Web-scraping with Selenium

Brian Yee
5 min readAug 18, 2019

--

Delicious, delicious data. Images from Alpes London.

Web-scraping is a technique that programmers use to parse through webpages and automatically retrieve data. Data gathering is an important step when data scientists start a new problem, so web-scraping is a very important skill to have since the internet is a vast resource of data that should be utilized.

Websites are all written using HTML and CSS and like other coding languages, there is are patterns and specific syntax that allow us to easily locate the information that we need. Using Python libraries like requests and BeautifulSoup, we can pass the HTML of websites into our program to get and clean the information that we need. However, most sites nowadays include JavaScript elements that are only executed by the client so simply passing the HTML code into our program will not give us access to all the data available on the webpage.

Selenium Webdriver

Mercury was the primary browser automator before Selenium.
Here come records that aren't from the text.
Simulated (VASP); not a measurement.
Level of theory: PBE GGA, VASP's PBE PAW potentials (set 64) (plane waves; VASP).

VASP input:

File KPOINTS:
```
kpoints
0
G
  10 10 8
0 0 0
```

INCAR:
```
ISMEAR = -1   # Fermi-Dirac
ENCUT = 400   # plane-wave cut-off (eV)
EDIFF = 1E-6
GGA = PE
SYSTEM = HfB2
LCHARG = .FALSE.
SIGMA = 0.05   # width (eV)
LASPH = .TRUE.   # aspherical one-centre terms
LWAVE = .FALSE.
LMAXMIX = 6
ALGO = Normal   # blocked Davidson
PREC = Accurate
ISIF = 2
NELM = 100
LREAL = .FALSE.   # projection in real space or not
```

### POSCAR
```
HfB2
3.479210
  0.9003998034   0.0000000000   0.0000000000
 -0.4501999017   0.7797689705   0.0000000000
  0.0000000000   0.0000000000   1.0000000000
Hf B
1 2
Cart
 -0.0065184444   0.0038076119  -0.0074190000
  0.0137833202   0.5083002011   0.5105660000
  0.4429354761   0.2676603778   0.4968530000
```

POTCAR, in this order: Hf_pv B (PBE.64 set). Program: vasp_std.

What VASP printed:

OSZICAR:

Selenium is way that allows us to automate browsers using code by mimicking keystrokes and button presses. Specifically for web-scraping, this gives us a way to load and interact with JavaScript elements in websites.

Installing Selenium

Just like with most libraries in Python, Selenium can be installed with

pip install selenium

You will also need to install the required driver and put it into your PATH (usr/local/bin or usr/bin) to allow Python to interact with your browser of choice. Here are the drivers to Google Chrome and Mozilla Firefox.

Pre-Scraping Checklist

Before writing your web-scraper, it is important to check if the site we are thinking of scraping has a good public API that can get us the data we need. If the site we are looking to scrape doesn’t have a public API, next is to check the site’s rules about web-scraping. Check the site’s Terms of Service and also the site’s robots.txt file (if the site has a robots.txt, it can be reached by typing site_url.com/robots.txt). The robots.txt file for Medium looks like this:

Medium’s robot.txt file

The robots.txt file will define restrictions for webcrawlers that visit. For more information about the syntax of robots.txt files, you can check out this site.

Web-scraping Etiquette

While web-scraping, there are some guidelines that should be followed regardless of what site you’re scraping.

  • Don’t scrape anything that breaks Terms of Service or copyrights.
  • Limit the requests/second of your program.
    Don’t overload the site’s servers with your requests. Include waits between requests or process the data between requests to space them out.
  • Look only at what you need.
    Avoid scraping everything from a site and search specifically for what you need. Some sites include “honeypots” which are links that can only be found through the HTML code. These can either trap the crawler in an infinite loop or alert the admins and flag your IP address.

Using Selenium

The first thing to do, is create a new webdriver that will execute your code. This is done by executing the following:

from selenium import webdriverdriver = webdriver.Chrome()

Wait a second..

It is important to put waits into your web-scraper for two reasons:

  1. Elements load in sequentially, so the element you are looking for might not load immediately.
  2. Too many requests/second will overload the server.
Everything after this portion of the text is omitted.